The housing market is in the “grip of macro headwinds stemming from the Middle East conflict” and, with interest rate rises on the horizon, the outlook for buyers remains challenging, according to the Royal Institution of Chartered Surveyors (RICS).
The comments in the latest RICS UK Residential Market Survey mirror sentiment shared in recent weeks by both Nationwide and Halifax in their respective house price indices; a subdued market is expected in to the short and medium term as a result of “higher mortgage rates and wider geopolitical uncertainty continuing to weigh on buyer demand and sales activity.”
The monthly sentiment survey tracks the RICS community’s view on market demand and supply. This month, continued negative sentiment predicts “subdued conditions… over the coming months, while the outlook for the year ahead has also softened noticeably.”
New buyer enquiries remained firmly negative in April, recording a net balance of -34%, albeit slightly improved from -40% recorded in March. Agreed sales also remained weak, with a net balance of -36%, broadly unchanged from -35% previously. Sales expectations for the next three months registered -32%, while twelve-month sales expectations softened to -6%, marking a move into marginally negative territory.
On the supply side, two months of neutral and then negative responses to questions about future pipeline suggests listings could weaken with the new appraisals measure falling to -16%, down from zero the previous month. This is starting to show in new instructions which were broadly flat said RICS; new instructions recorded a net balance of -3%.
The consensus amongst surveyors in London, the South East, East Anglia and the South West is that pricing will continue to come under pressure. The North of England may fare better, with marginally positive readings from respondents .
RICS head of market research and analysis, Tarrant Parsons, said: “April’s results show a housing market still in the grip of macro headwinds stemming from the Middle East conflict.
“Recent warnings from the Bank of England that interest rate rises may be required to tackle renewed inflation, driven by elevated oil prices and disrupted supply chains, underline the challenging environment facing buyers. Until there is a clearer path for inflation and borrowing costs, activity and sentiment look set to remain subdued, particularly across southern England and London where affordability pressures are most acute.”
Many of the members RICS spoke to for its report referenced the conflict in the Middle East affecting confidence. In London, Roshan Sivapalan MRICS of Blakes Surveyors, said: “Ongoing Middle East uncertainty and recent mortgage rate increases are suppressing sales activity. However, demand persists for realistically priced stock, and the market continues to function where pricing aligns with buyer expectations.”

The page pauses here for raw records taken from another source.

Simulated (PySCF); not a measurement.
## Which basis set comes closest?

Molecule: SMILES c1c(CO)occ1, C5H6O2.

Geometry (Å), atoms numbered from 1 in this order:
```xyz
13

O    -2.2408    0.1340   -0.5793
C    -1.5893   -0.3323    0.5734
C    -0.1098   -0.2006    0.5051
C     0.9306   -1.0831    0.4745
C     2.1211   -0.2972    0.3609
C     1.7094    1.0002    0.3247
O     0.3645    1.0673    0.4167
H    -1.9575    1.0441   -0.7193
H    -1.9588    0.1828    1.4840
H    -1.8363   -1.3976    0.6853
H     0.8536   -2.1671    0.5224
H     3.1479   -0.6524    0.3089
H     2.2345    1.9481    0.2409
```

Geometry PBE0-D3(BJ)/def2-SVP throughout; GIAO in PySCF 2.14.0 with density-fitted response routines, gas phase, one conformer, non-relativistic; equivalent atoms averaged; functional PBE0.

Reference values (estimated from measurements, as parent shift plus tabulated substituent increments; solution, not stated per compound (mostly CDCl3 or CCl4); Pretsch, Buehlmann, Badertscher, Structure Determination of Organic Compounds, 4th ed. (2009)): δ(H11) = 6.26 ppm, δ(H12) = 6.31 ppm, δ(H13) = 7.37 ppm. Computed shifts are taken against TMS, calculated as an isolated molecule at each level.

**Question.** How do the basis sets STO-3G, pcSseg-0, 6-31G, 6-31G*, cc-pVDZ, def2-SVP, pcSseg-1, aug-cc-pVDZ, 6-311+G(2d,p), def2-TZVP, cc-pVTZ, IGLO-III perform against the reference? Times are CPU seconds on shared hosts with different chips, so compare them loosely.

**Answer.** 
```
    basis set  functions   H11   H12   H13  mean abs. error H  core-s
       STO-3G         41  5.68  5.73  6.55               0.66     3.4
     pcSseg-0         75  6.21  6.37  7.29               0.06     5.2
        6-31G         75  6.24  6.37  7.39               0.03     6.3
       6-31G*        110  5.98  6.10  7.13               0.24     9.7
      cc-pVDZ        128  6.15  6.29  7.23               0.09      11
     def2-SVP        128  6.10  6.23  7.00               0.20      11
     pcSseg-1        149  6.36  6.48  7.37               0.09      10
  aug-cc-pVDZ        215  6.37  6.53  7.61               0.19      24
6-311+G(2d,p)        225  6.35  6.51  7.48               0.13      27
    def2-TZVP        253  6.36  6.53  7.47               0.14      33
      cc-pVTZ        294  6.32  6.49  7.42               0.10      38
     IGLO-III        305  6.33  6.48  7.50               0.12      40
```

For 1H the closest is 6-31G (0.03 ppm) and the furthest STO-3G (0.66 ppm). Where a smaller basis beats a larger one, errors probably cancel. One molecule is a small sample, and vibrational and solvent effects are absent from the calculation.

Confidence is proving more resilient in the North of England, as illustrated by Neil Foster MRICS of Hadrian Property Partners in Northumberland.
He said: “The sales market shuddered at the start of conflict in the Middle East, and the continued (relatively) high cost of borrowing has suppressed the investment market. However, sales activity appears to be reviving, and we expect May to yield an increase in activity.”